Friday, 27 September 2013

Lifesaver - SSIS All in one

SQL Server Integration Services

SQL Server Integration Services (SSIS) is a component of SQL Server which can be used to perform a wide range of Data Migration and ETL operations. SSIS is a component in MSBI process of SQL Server. This is a platform for Integration and Workflow applications. It is known for a fast and flexible OLTP and OLAP extensions used for data extraction, transformation, and loading (ETL).
The tool may also be used to automate maintenance of SQL Server databases and multidimensional data sets.

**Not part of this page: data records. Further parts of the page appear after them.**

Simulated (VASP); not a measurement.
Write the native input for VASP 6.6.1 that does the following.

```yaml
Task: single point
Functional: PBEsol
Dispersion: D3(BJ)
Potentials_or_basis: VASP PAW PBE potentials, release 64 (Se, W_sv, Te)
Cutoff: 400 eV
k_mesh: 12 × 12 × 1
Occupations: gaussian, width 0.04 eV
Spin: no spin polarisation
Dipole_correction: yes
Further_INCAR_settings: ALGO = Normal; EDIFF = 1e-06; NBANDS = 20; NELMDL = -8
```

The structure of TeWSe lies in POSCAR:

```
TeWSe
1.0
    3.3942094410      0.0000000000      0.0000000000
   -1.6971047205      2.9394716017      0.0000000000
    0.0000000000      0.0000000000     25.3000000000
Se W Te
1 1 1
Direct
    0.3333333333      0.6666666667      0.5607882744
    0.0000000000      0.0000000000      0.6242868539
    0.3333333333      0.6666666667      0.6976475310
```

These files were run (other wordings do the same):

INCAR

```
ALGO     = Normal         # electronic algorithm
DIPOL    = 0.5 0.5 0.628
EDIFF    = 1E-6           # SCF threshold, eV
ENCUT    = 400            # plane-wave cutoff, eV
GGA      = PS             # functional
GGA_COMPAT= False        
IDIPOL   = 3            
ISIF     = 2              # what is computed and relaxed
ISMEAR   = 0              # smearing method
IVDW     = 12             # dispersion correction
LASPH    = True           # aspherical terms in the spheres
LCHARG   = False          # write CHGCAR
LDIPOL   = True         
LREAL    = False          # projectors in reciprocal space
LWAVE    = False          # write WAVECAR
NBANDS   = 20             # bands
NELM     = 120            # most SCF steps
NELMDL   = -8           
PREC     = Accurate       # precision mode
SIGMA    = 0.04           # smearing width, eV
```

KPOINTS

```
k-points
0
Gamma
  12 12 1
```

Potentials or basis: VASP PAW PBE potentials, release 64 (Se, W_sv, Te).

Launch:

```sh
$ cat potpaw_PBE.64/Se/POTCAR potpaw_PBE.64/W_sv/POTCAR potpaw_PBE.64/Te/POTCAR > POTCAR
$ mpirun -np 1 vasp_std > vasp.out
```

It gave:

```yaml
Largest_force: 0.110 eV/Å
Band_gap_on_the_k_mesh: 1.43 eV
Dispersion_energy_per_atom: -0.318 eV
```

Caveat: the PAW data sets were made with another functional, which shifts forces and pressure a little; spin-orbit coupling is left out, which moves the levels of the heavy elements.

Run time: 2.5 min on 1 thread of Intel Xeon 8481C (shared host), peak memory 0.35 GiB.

Business Intelligence Development Studio (BIDS) for Development of SSIS Projects SQL Server Management Studio (SSMS) to manage the SSIS Packages and Projects

SSIS workflow
Workflow is a set of instructions to specify how to execute tasks and containers within SSIS Packages

Control flow
Control flow contains one or more tasks & containers that execute when the package runs.
Control order or define the conditions for running the next task or container in the package control flow, we use precedence constraints to connect the tasks and containers in a package.
A subset of tasks and containers can also be grouped and run repeatedly as a unit within the package control flow.

Data flow
Data flow contains the sources and destinations that extract and load data, the transformations that modify and extend data, and the paths that link sources, transformations, and destinations
Data Flow task is the executable within the SSIS package that creates, orders, and runs the data flow.
Separate instance of the data flow engine is opened for each Data Flow task in a package.

Categories in the Data Flow
Data Sources, Transformations, and Data Destinations.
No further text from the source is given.